When coffee fans debate the optimal brew, the argument often centers on the relationship between roast strategies and caffeine levels. But after a recent gauntlet of laboratory tests, researchers believe they identified the blend of factors comprising the perfect cup balancing flavor and zing—and dark roast diehards may want to finish taking a sip before finding out the results.
“Over 20 years ago, I heard a barista claim that dark roasts have more caffeine, but a decade later, I was exposed to the contrasting idea that light roasts were the king of caffeine. Yet, I couldn’t find any convincing data,” Zachary Lindsey, an assistant professor of physics at Georgia’s Berry College, said in a statement.
Lindsey’s team recently analyzed the relationship between coffee beans’ chemical and physical attributes through various roasting and brewing scenarios. While their trial focused on only natural and washed processed Ethiopian beans, researchers examined five varieties of roasts across brew times of one, two, and ten minutes using a machine with a 15:1 water-to-coffee ratio.
“When selecting a brew method, the main goal was to implement a procedure that could consistently produce brews within a wide range of extraction yields by only varying the brew time,” said Lindsey.

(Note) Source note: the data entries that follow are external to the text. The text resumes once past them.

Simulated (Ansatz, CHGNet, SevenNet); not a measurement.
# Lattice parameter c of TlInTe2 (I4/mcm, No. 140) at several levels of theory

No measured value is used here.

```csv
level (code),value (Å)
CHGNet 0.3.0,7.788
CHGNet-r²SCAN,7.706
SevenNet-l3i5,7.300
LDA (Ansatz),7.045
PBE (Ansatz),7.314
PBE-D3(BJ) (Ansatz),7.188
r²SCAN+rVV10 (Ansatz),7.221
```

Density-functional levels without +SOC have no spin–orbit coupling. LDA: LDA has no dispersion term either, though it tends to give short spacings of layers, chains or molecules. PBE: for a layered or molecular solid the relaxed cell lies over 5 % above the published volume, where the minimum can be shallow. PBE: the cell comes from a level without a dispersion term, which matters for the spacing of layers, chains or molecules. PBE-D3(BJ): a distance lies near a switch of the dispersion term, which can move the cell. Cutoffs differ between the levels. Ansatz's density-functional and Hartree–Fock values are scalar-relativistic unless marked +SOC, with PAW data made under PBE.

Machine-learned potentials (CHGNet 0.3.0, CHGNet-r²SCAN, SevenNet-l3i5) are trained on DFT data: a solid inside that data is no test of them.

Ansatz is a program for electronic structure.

The results, published in the journal Scientific Reports, offer a detailed look at 30 unique coffee combinations on microscopic and chemical levels. Lindsey and colleagues used high-performance liquid chromatography (HPLC) to assess molecular makeup of soluble compounds like caffeine and chlorogenic acids. In this process, a brew’s compounds are separated according to their interactions with a standard material to measure concentration. Scanning electron microscopy (SEM) imaged whole and ground beans to provide observers with a close look at porosity and grain size, thereby better highlighting how roasting physically affects coffee.
For the third and final tool, the team turned to refractometry—the measurement of light bending—to learn brewing extraction yields. According to the study, attributes such as caffeine content are the result of intricate relationships between how coffee is roasted, and how well its organic compounds can dissolve into water.
As Lindsey explained, “During roasting, the volume and porosity of the coffee seeds increase as the roast progresses, which makes it easier for compounds to move in or out of the system.”
For example, porosity, or the measure of a coffee ground’s void spaces, grows due to longer grinding times. This means that a larger amount of each coffee ground’s internal surface area is exposed to water. But when it comes to caffeine, light and medium roasts on average measured higher levels than darker variants across the roasting spectrum samples. Lindsey’s team explained that this is due to the amount of caffeine that is lost during the process. Darker roasts, however, maintained higher caffeine levels than lighter roasts when porosity and extraction yields were uniform across all varieties.
“Although the interplay between roast degree and caffeine content has been addressed over 20 times in the literature, the prevailing theory is that caffeine remains stable during the roasting process,” Lindsey argues. “However, we establish a clear relationship between roast degree, caffeine content, and extraction yield.”
Like most preferences, your ideal coffee brew is ultimately a matter of personal taste (or access to ultrasonic frequencies). But if your main goal at the end of the day is to get a much-needed energy boost, Lindsey suggests a medium roast blend for the most caffeine per cup.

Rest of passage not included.